GIZ – Evaluation of the Basic Education Programme for Afghanistan
The present study’s first aim was to review the relevance and impact of the strategic choice made by GIZ BEPA’s to use community mobilization as a conduit for the promotion of girls’ secondary education. Its second aim was to evaluate the quality of implementation and sustainability of the programme; and finally, it will provide GIZ with practical recommendations for the improvement and potential extension of the programme.
UNMAS/UNOPS – Evaluation of the Mine Action Programme of Afghanistan (MAPA)
UNMAS and the Mine Action Programme of Afghanistan (MAPA) are in a paradoxical situation. Successful and increasingly efficient over the past six years, the MAPA is now in a delicate position to negotiate the years to come, as it struggles to secure the yearly funding it needs to allow Afghanistan to fulfil its treaty obligations.
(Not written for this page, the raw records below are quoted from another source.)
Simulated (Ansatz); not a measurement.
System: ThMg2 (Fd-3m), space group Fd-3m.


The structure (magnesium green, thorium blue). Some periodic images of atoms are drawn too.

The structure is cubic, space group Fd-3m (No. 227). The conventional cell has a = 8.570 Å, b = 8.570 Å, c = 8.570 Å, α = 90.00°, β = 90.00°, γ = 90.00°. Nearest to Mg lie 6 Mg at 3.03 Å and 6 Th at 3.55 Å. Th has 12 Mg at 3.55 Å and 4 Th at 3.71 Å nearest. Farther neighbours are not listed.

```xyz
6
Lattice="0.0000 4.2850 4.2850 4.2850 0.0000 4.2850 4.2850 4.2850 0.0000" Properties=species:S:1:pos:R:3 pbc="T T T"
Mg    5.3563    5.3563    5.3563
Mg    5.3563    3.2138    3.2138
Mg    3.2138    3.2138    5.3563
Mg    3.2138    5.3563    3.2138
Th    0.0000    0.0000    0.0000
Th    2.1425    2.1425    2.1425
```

ILO – Market Opportunity Mapping in Somalia
This report provides an evidence-based strategy for increasing employment opportunities and skills training for youths, women and IDPs in Baidoa and Beletweyne districts in Somalia. This is both a timely and necessary exercise as the Federal Government of Somalia continues to implement development and rehabilitation projects based on the five Peacebuilding and Security Goals (PSGs) of the New Deal.
OCHA – September Humanitarian Bulletin
In a challenging Afghan environment, Cash Transfer Programmes (CTPs) have proven to be an efficient, safe, and flexible assistance tool that has delivered all or part of a response: i) in emergency or development situations; ii) across a large spectrum of activities (livelihoods, WASH, food security), and iii) in diverse geographic locations (urban and rural communities). To fuel the on-going debate, we listed for OCHA key findings and lessons learned from Samuel Hall’s most recent publications.
DRC – Working with CSOs
The Somali Compact, a component of the New Deal framework, will shape international engagement in South Central Somalia over the next three years (2014-16). The Compact provides “an overarching strategic framework for coordinating political, security and development efforts for peace and statebuilding activities.” In the case of Somalia, the New Deal has identified priority areas within all of the 5 Peacebuilding and Statebuilding Goals (PSGs). It is within these PSGs that aid to Somalia will be channelled. However, a year into the process, there is still little clarity amongst implementing organisations, of whether this process accounts for Somalia’s 3 million people who are displaced and the volatile context, both in security and natural disasters in which Somalia exists. International organisations providing assistance in Somalia are in search of durable solutions and working with civil society organisations to ensure that a) international and national frameworks are consulting with the civil society in Somalia and b) the civil society represents the people of Somalia.
ILO/UNICEF – Breaking the Mould
In 2011, the ILO Kabul Office published Buried in bricks: A rapid assessment of bonded labour in brick kilns in Afghanistan, a ground-breaking study on the extent and nature of one of the most prevalent yet least known forms of hazardous child labour and bonded labour in brick kilns in two provinces in Afghanistan. The report identified the actors involved in exacting forced and child labour in brick kilns in the country and those intervening to combat it, and examined the situation of specific vulnerable population groups and the structure of debt bondage in the sector and beyond. This follow-up study, Breaking the mould: Occupational safety hazards faced by children working in brick kilns in Afghanistan, based on research undertaken in 2013, digs deeper into the evidence on the health of children working in brick kilns in Afghanistan. It examines the specific occupational safety and health hazards they face, taking gender differences into consideration, and examines possible remediation measures. The new study compares the health of children working in brick kilns with their siblings and other children who do not work in the kilns. Guided by the World Health Organisation’s conceptual framework on the social determinants of health, it examines mental and social well-being as well as physical health.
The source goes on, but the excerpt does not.